Having purchased a house at the juncture of leafy Queen’s Park and Randwick in Sydney’s East, Sophie Solomon’s client didn’t want to go with the pre-approved plans.
Shunning the huge second floor and erasure of the ground floor, her client “wanted it to be more modest,” as Solomon explains, with the initial design conversation being “more about a process of subtraction that addition,” that retained the ground floor, removed the roof from the back deck and proposed a modest upper level.
The material palette was an early primary consideration with the existing home of the project ilk, with nice bones but ugly bricks. And, while not a heritage building, the house sits among a mix of heritage and no heritage homes, and is close enough to the beach for its influence to be felt.
To this end, it was agreed that a simple white cladding (Dulux vivid white painted Selflok Weather Groove), with timber accents and screens (Weathertex and Vic Ash shiplap cladding ASH Sustainable), would allow the house its own character while sitting quietly on the street.

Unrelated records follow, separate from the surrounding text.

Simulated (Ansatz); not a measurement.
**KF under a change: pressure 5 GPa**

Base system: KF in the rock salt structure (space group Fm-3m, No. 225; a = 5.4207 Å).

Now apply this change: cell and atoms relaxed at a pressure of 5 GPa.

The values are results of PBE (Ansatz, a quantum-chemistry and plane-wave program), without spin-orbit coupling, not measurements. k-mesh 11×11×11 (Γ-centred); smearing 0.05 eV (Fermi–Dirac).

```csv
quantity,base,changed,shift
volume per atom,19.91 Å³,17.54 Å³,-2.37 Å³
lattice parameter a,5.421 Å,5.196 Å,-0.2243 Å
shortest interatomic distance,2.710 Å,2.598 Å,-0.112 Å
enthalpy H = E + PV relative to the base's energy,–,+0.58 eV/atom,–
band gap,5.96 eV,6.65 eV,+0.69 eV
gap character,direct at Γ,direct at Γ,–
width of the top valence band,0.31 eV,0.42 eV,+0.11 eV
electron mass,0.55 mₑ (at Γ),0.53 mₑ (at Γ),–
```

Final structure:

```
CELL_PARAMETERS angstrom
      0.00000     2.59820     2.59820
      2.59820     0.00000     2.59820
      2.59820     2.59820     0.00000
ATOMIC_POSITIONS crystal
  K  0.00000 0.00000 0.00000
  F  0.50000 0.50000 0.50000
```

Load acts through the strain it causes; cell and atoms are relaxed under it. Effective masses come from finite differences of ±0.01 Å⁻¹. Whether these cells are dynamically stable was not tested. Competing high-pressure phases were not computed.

Elongating the apertures of windows, doors and garage by extending the timber detailing above the lintel, the modernist form of the house is shifted: “It had quite a horizontal aspect with the balcony for the bedroom going all the way across. And it was very boxy. I was trying to break the scale of that box down and put the focus on that verticality and elevation of the roof, says Solomon of the timber screens that give the home its name.
Compounding this is a corner detail of glazing, that continues as glass cladding past the window to the roof line: “Although it’s very simple, there’s quite a lot of layering, and you get nice shadows, which the simple material palette helps emphasise,” says Solomon.
At the rear of the property, a large enclosed deck has been readdressed as a pavilion. Painted white, the crisp geometric lines frame and expand the liveability of the ground floor, while screened windows above allow the upper floor to sit back. Flowing from the pavilion are house wide wooden stairs leading to an unencumbered expanse of walled lawn.
The interior is similarly simplified with natural materials set against stark white walls. Timber dominates with engineered oak flooring (Grand Oak Monarch, Inhaus Living) providing a warm foundation throughout the lower floor. A large green Tephih Neptune rug (Globe West) adds texture and warmth, while furniture (all Globe West) is in keeping with the natural aesthetic.
The upper volume is very much a private area with the large main bedroom at the front and two smaller bedrooms to the rear. The whole of this floor is carpeted in Cavalier Bremworth wool for a luxurious underfoot warmth, while brushed nickel tapware provides an understated polish to the timber detailed bathrooms.
The resulting home is very much that, a home. Simple, refined, elegant, these words come quickly to mind with both the architecture and interior sitting with quite certainty in both the street and the client’s sustainability ethos and considerations.